As an example, let's create transformations, which will allow us to look at closed opportunities (i.e. actual sales) by year, quarter and the following categorical dimensions:

  • Size of the deal, i.e. Small (<5k$), Medium (5k$ - 25k$), Big (25k$ - 100k$), Jumbo (>100k$)
  • Type of deal, i.e. New Business, Renewal, Add-On Business
  • Client's location
  • Client's industry
  • Client's size, i.e. Small (<100 employees), Medium (100 - 999 employees), Large (1k - 20k employees), Strategic (>20k employees)

Adding Custom Transforms

Let's create two additional tables:

  • A table that includes won opportunities only and a custom category column for deal_size (opportunity_won.sql)
  • A table that includes account categories, clients' countries, industries and a custom category column for company_size (account_category.sql).
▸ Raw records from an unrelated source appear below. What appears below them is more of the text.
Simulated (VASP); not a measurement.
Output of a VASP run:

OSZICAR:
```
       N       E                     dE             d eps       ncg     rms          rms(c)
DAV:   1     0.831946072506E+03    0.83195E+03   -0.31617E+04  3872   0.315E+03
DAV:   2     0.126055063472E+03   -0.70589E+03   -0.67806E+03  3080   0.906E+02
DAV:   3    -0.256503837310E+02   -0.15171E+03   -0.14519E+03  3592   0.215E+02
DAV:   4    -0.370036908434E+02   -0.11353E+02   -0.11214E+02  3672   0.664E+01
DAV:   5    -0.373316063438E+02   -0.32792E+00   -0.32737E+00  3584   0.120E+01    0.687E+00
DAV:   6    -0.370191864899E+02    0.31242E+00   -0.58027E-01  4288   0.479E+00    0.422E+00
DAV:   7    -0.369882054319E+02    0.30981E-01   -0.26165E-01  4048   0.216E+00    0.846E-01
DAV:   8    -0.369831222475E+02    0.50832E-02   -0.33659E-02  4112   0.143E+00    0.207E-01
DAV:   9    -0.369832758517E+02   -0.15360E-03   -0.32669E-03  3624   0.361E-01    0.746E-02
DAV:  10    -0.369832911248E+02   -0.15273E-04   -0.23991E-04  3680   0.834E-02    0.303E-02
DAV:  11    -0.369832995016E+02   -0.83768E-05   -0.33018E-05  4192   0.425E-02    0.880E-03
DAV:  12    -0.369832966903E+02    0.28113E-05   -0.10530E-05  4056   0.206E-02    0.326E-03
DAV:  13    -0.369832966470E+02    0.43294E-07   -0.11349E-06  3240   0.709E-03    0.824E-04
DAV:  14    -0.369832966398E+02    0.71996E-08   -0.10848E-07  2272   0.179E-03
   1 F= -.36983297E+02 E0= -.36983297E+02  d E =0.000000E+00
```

These tables must be added as dbt models (.sql files) under the sfdc-project/transform/models/my_meltano_project/ directory or any of its subdirectories.

# opportunity_won.sql
with source as (
    
    -- Use the base sf_opportunity model defined by Meltano's 
    --  prepackaged tap_salesforce model
    select * from {{ref('sf_opportunity')}}

),

opportunity_won as (
    select
        -- Attributes directly fetched from the Opportunity Table
        opportunity_id,
        account_id,
        owner_id,

        opportunity_type,
        lead_source,

        amount,

        -- Additional Calculated Fields

        -- Add a deal size categorical dimension
        CASE WHEN
          amount :: DECIMAL < 5000
          THEN '1 - Small (<5k)'
        WHEN amount :: DECIMAL >= 5000 AND amount :: DECIMAL < 25000
          THEN '2 - Medium (5k - 25k)'
        WHEN amount :: DECIMAL >= 25000 AND amount :: DECIMAL < 100000
          THEN '3 - Big (25k - 100k)'
        WHEN amount :: DECIMAL >= 100000
          THEN '4 - Jumbo (>100k)'
        ELSE '5 - Unknown'
        END                         AS deal_size,

        -- Add Closed Date, Month, Quarter and Year columns
        CAST(closed_date AS DATE) as closed_date, 
        EXTRACT(MONTH FROM closed_date) closed_month,
        EXTRACT(QUARTER FROM closed_date) closed_quarter, 
        EXTRACT(YEAR FROM closed_date) closed_year  

    from source

    where is_won = true and is_closed = true
)

select * from opportunity_won
# account_category.sql
with source as (
    
    -- Use the base sf_opportunity model defined by Meltano's 
    --  prepackaged tap_salesforce model
    select * from {{ref('sf_account')}}

),

account_category as (

    select

        account_id,

        -- Set NULL values to 'Unknown'
        COALESCE(company_country, 'Unknown') as company_country,

        -- Set NULL values to 'Unknown'
        COALESCE(industry, 'Unknown') as industry,
        
        -- Add a company size categorical dimension
        CASE WHEN
          number_of_employees < 100
          THEN '1 - Small (<100)'
        WHEN number_of_employees >= 100 AND number_of_employees < 1000
          THEN '2 - Medium (100 - 999)'
        WHEN number_of_employees >= 1000 AND number_of_employees < 20000
          THEN '3 - Large (1k - 20k)'
        WHEN number_of_employees >= 20000
          THEN '4 - Strategic (>20k)'
        ELSE '5 - Unknown'
        END                         AS company_size

    from source
)

select * from account_category

In order to have the results of the transformations materialized in the analytics schema, we need to update sfdc-project/transform/dbt_project.yml. For more details on materialization options, please check dbt's documentation.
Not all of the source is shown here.